The timeframe was confirmed in the EBA's newly published work programme for 2019 (31-page / 371KB PDF) in which it said new guidelines on outsourcing would be published in the first quarter of the year.
The EBA opened a consultation on proposed new outsourcing guidelines back in June. That consultation closed in September. The EBA recently published the responses it received to its consultation, including submissions from Pinsent Masons, the law firm behind Out-Law.com.
Pinsent Masons said that competition and digital innovation at banks is at risk unless significant changes are made to the EBA's draft guidelines on outsourcing. Pinsent Masons highlighted a number of issues with the EBA's draft guidance, including the broad definitions given to key terms, the broad scope of the guidelines' intended application and the requirements they set out around audit rights and sub-contracting arrangements.
"Many of the issues we have identified in our consultation response have also been highlighted in the responses others have submitted to the EBA," said financial services and technology law expert Yvonne Dunn of Pinsent Masons. "In total, the EBA has published 49 responses and we are aware that others have responded on a confidential basis. This is a large number of responses which demonstrates the importance of these guidelines to the financial services sector and the desire to influence the future direction of travel."

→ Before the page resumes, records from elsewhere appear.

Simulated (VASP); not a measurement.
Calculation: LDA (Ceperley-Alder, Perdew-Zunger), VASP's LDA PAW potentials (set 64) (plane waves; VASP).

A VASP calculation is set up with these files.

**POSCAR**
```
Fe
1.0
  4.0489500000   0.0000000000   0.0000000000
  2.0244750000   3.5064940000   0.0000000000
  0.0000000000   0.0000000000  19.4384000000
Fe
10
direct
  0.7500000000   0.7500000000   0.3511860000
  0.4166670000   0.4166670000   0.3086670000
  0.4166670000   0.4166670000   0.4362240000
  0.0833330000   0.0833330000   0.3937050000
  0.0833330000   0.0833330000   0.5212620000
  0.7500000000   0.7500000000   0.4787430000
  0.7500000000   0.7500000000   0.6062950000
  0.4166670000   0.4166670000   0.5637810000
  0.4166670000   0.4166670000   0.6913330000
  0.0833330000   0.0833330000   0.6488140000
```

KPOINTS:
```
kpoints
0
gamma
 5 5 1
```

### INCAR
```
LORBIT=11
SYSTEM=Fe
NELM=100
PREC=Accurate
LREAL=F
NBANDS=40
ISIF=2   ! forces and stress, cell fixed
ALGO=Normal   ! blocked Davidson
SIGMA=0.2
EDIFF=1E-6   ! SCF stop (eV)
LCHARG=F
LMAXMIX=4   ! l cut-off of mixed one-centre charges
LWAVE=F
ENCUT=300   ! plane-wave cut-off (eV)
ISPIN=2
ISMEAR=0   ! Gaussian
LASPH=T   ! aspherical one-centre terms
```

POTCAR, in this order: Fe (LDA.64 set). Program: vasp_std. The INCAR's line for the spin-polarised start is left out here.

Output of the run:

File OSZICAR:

"There are some clear themes emerging from the feedback, including: the fact that the definition of 'outsourcing' is felt to be too broad; the lack of distinction between external and intragroup outsourcing; the application of the guidelines to non-critical or important outsourcings; the need to consider the challenges of applying the guidelines to cloud outsourcing; and the need to balance the stated aim of proportionality with some of the more prescriptive requirements in the guidelines. We remain hopeful that the EBA will address these key issues when it comes to finalise the guidelines in the first quarter of 2019," she said.
The new outsourcing guidance will be an important document as, when finalised, it will update the existing Committee of European Banking Supervisors (CEBS) outsourcing guidelines that have been in place since 2006 as well as separate cloud outsourcing recommendations the EBA has developed more recently, which only came into effect in July.
The EBA has said that it will issue a follow-up report or opinion on "the implementation" of its cloud outsourcing recommendations. It has still to confirm when in 2019 that paper will be published.
According to the EBA's work programme for 2019, the supervisory body will continue to focus much of its attention on the regulatory compliance implications of fintech.
Specifically, the EBA said that new reports and guidelines can be expected on "innovation facilitators and the cross-border coordination of schemes" in the final quarter of next year. It said "a regulatory perimeter for new financial activities and ‘sandboxing’ and ‘innovation hub’ schemes" is one of its priority policy areas. It has promised a report or opinion on "cross-border obstacles with regard to innovation" between the beginning of April and end of June 2019.
In 2019, the EBA has also promised to issue guidelines and a report or opinion on IT management and security. It also plans to develop a "coherent cyber resilient testing framework" next year.
The EBA is also due to publish reports on emerging technology risks and related guidance for prudential supervisors, such as big data and data analytics, distributed ledger technology and open banking, in the second and fourth quarters of 2019, it said.
A further report on regulatory technologies (regtech) is also expected to be issued towards the end of next year, it said.